When I had a more secure job, we lived on the financial edge. For us, living on the edge didn't mean we were going on spending sprees at Tiffany's or paying bills late. Our risky financial habit was making debt repayment a priority without having an emergency fund. After watching so many friends and colleagues get laid off in the past 5 years, it's become crystal clear that liquid savings is essential. It's been more difficult than I expected to overcome my desire to eradicate debt before saving. According to a recent article by Forbes, the question of whether to increase savings or pay off debt becomes even more critical for baby boomers on the verge of retiring. According to the article, the median balance of 401(k) and IRAs for baby boomers was $120,000. Meanwhile, 41 percent of boomers had credit card debt in 2010, which was up from 33 percent for people in the same age bracket in 1989. As members of Generation X, we don't want to slack off on saving in our 40s. If we don't, we might be in the same predicament as the boomers.
Getting pleasure out of saving
Some people get pleasure out of spending, while others get pleasure out of savings. Instead of gravitating toward pleasure, I tend to avoid the pain. For me, having debt is unpleasant. To change my habit, I have to remind myself of the risks involved with having insufficient savings during a family financial crisis.

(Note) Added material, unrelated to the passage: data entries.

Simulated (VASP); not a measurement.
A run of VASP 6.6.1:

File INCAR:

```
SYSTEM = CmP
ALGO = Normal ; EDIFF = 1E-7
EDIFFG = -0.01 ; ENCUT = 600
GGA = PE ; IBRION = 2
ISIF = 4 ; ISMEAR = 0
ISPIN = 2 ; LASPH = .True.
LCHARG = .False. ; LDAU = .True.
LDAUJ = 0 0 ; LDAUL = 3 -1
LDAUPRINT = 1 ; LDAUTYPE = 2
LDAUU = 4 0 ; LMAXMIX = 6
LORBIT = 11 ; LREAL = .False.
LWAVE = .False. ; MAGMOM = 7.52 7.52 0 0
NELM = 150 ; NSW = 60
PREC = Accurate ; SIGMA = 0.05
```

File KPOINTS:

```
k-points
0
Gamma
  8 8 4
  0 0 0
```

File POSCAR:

Matching my savings and debt
One of my tricks is to balance out my debt with equal savings. I write two columns. In one column, I write down how much money we owe on our car. In the other column I write down how much we have in our new car savings fund. I made it a goal to have more in savings than what we owe on our car loan. With my mortgage, I keep a separate house emergency fund. As soon as I have more in savings than what we owe on our house, I'll pay extra toward the mortgage again.
Taking advantage of low rates
Building up savings is helping me to feel more secure about my future. I still don't like the fact that I owe the mortgage company and credit union money. However, I remind myself that we have a 2.75 percent interest rate on our home as well as a rate under 3 percent on our car loan. I check my Roth 401(k) returns every month to remind myself that my money is making me more money.
Making it easy to access money
I've always heard financial experts recommend people make it difficult to access their money so they won't be tempted to spend it. I found that approach backfired when I needed to access retirement money to pay for my son's college. I would have preferred to take out the money I had put in a Roth IRA instead of taking a 401(k) loan. Now we save using the Roth IRA and Roth 401(k) retirement savings vehicles because we know life is unpredictable. We should be able to access our own retirement money in our 40s if we want to.
It may take us several years before we have an adequate emergency fund, but with each month that passes by gets us closer to our goal. We aren't trying to have a 3-month, 6-month or even 8-month emergency fund. We just want as much in savings as we owe on our mortgage and car.